June 1, 2011
Sixth Circuit rejects Atkins and Graham attack on 15-year ACCA mandatory minimum
A Sixth Circuit panel this morning has an interesting little opinion rejecting an Eighth Amendment attack on a mandatory 15-year prison term for a gun possession offense by a career criminal. Here is the start and excerpts from the opinion in US v. Moore, No. 09-5935 (6th Cir. June 1, 2011) (available here):
Defendant Martino Moore, a four-time convicted felon, possessed a firearm one night in 2007. That event carried with it serious ramifications. It meant as an Armed Career Criminal he was subject to a mandatory minimum penalty of 180 months’ imprisonment. Moore argues on appeal that the imposition of this mandatory minimum sentence, as applied to him, violates the Eighth Amendment. We disagree and thus affirm....
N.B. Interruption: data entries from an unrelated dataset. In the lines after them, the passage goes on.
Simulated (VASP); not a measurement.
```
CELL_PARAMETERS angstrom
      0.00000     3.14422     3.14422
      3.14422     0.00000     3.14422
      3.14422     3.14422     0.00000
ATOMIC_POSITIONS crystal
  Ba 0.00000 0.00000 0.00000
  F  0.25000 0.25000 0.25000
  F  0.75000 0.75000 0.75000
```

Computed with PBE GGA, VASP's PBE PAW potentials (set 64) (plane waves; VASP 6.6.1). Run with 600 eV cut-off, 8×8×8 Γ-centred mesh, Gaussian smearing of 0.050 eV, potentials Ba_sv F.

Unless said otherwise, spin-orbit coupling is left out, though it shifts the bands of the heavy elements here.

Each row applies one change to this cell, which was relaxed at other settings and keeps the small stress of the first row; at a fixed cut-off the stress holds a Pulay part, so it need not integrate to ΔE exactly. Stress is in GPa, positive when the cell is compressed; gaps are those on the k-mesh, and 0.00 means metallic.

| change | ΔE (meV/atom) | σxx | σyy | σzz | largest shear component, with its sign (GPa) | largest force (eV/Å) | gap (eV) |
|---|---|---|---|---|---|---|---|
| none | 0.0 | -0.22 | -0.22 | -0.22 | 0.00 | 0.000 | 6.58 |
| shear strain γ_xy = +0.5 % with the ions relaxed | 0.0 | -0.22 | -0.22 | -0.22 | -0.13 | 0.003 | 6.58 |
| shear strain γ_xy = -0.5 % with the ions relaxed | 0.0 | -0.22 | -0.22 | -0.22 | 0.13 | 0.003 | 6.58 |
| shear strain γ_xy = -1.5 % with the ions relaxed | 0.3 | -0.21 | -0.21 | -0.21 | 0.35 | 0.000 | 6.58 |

Moore argues that his mandated minimum sentence of fifteen years’ imprisonment violates the Eighth Amendment’s ban on cruel and unusual punishment. At the heart of his argument is the belief that a unique mitigating factor — his reduced culpability resulting from mental retardation — transforms an otherwise constitutional sentence into an unconstitutional one. In United States v. Tucker, we held that “[i]mposing a mandatory minimum sentence on a defendant with limited mental capabilities does not violate the Eighth Amendment ban against cruel and unusual punishment.” 204 F. App’x 518, 521 (6th Cir. 2006). We see no reason to depart from Tucker. Further, all of the circumstances of this case, including Moore’s mildly diminished mental capacity, convince us that the district court’s sentence was not grossly disproportionate to the crime committed.